With Jeff Van Gundy leaving ESPN, the network’s main NBA broadcast team needed an addition. The Worldwide Leader found that addition in Doris Burke and Doc Rivers. The two will join legendary play-by-play voice Mike Breen on the call.
The news of two new faces on the broadcast meant Van Gundy’s co-analyst Mark Jackson has been relegated.
On The Dan Le Batard Show with Stugotz on Wednesday, Dan said he’s unbothered by the move considering he rarely watches a game listening to the broadcasters.
“To me, as someone who largely consumes these things with the sound down, I almost don’t care at all who is broadcasting that you could only get my attention if you’re truly awful,” Le Batard said. “And most of the other pieces I view as interchangeable. So I imagine Doc Rivers and Doris Burke and Mike Breen will be about as good as Jeff Van Gundy, Mark Jackson and Mike Breen.”
Stugotz chimed in saying the broadcasting pairings are a nonfactor in whether or not he watches an NBA contest.
“I don’t care if no one’s calling the game. If it’s a game I want to watch, I’m going to watch the NBA game,” he said. “Like people get outraged about this stuff, and I guess I understand why. But if you want to watch a basketball game, you’re not tuning in because Mike Breen is calling it.”
Amin Elhassan added that the decision to go with some fresh analysts alongside Breen was largely due in part to the fact that Jeff Van Gundy, and to some extent Jackson, wasn’t shy about being overly critical of officiating and things like load management. He said it doesn’t matter in the grand scheme of things who calls the games, but it made sense that the league and ESPN would want to try to go in a different direction.

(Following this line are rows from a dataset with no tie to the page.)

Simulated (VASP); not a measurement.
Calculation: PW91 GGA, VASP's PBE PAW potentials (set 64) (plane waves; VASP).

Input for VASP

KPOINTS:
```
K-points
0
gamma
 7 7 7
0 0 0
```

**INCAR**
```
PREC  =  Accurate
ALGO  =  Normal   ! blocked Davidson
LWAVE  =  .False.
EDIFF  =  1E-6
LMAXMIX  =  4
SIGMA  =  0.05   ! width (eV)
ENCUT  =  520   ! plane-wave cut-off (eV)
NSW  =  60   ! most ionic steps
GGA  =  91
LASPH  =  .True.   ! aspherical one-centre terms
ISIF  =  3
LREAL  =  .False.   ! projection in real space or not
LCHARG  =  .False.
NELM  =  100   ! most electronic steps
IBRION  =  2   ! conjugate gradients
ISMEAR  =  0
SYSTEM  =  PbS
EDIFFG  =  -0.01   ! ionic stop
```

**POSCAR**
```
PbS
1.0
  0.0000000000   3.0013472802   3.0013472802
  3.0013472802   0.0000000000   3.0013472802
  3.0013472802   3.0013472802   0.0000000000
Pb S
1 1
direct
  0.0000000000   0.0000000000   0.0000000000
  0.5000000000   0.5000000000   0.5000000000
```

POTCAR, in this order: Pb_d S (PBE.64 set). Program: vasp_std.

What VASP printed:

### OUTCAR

“However many millions of people are watching, this is the most watched event in our sport, and you’re getting bombarded with kind of a negativity,” Elhassan said. “I can see from the league’s standpoint of ‘Yo, we’re trying to do a thing here. We’re trying to sell this. We’re trying to like let people be excited about it and be optimistic about it.'”
“You do need a breath of positivity in it,” Amin added. “From that standpoint, I don’t think you’re right. People don’t turn off or turn on the game, but our overall perception of the game can be colored by the people who are bringing it to us at the highest profile moments.”